The UK government once again has had a go at undermining one of the legal pillars of accountability by seeking to exert control over judicial reviews – a process which allows for legal challenge of the decisions of public bodies.
The Criminal Justice and Courts Bill was debated in the House of Lords today and three key amendments were introduced which put a halt to the proposed restriction of access to and limiting the findings of judicial review proceedings.
The first amendment reversed government plans which presumed within the draft legislation that individuals would fund the cost of judicial review proceedings themselves. This would immediately create an inequality of arms since without the possibility of access to legal aid, a significant percentage of applicants, despite the merit of their cases, would simply not take the risk that the judgement would go against them. They simply would not be able to match the financial and legal resources available to public bodies and government Departments.

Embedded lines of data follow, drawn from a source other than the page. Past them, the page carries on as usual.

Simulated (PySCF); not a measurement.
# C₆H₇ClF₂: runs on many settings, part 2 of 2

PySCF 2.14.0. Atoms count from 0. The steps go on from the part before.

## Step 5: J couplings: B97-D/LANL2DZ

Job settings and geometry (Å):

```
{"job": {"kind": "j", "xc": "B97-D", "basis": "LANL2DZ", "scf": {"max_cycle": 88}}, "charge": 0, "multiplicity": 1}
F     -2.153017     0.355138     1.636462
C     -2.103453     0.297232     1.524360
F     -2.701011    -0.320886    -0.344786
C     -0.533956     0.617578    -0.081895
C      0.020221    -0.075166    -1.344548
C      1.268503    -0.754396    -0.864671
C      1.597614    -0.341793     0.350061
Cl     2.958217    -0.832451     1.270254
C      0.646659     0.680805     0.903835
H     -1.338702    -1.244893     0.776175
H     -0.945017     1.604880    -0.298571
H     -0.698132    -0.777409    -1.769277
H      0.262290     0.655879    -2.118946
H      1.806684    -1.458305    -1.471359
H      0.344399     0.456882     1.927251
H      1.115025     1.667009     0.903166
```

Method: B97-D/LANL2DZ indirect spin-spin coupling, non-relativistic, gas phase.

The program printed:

A second amendment struck down a proposal that applications for judicial review could be denied if the defendant (i.e. the public body or government Department) could show that even if their action was unlawful, it made no difference to the applicant’s circumstances. The implications of such a clause in legislation would be, in essence, to endorse illegal actions by agencies of the state.
A third amendment which removed a clause that required applicants to provide detailed financial information was also passed. The three amendments were proposed by crossbench Peer Lord Pannick.
The position of government was supported amongst others by Lord Tebitt who argued that Parliament should uphold laws rather than the “unelected dictatorship” of the judiciary. One wonders with a statement like that if Lord Tebitt actually knows how a common law system operates.
What is most disturbing is the seemingly concerted efforts of the current British government to curtail any mechanisms that might act as a brake or a check on state abuses of power. I wrote here on Slugger the other day about concerns that the British government was seeking to devolve its liability for conflict-related human rights abuses to the Assembly parties. In tandem with that, it has threatened to derogate from the European Convention on Human Rights and not take cognisance of European Court of Human Rights Judgements in UK law and to repeal the Human Rights Act. It has stripped out legal aid provision, once again undermining the principle of fair and equitable access to justice.
The Bill has been returned to the House of Commons for further discussion. Plans to give the Lord Chancellor the power to redefine what is deemed to be “public interest” will form a large part of that debate. I would expect strong contributions from local Members of Parliament in that debate, not least given the recent widespread cross-party support for a Kincora Inquiry and the public interest elements of that.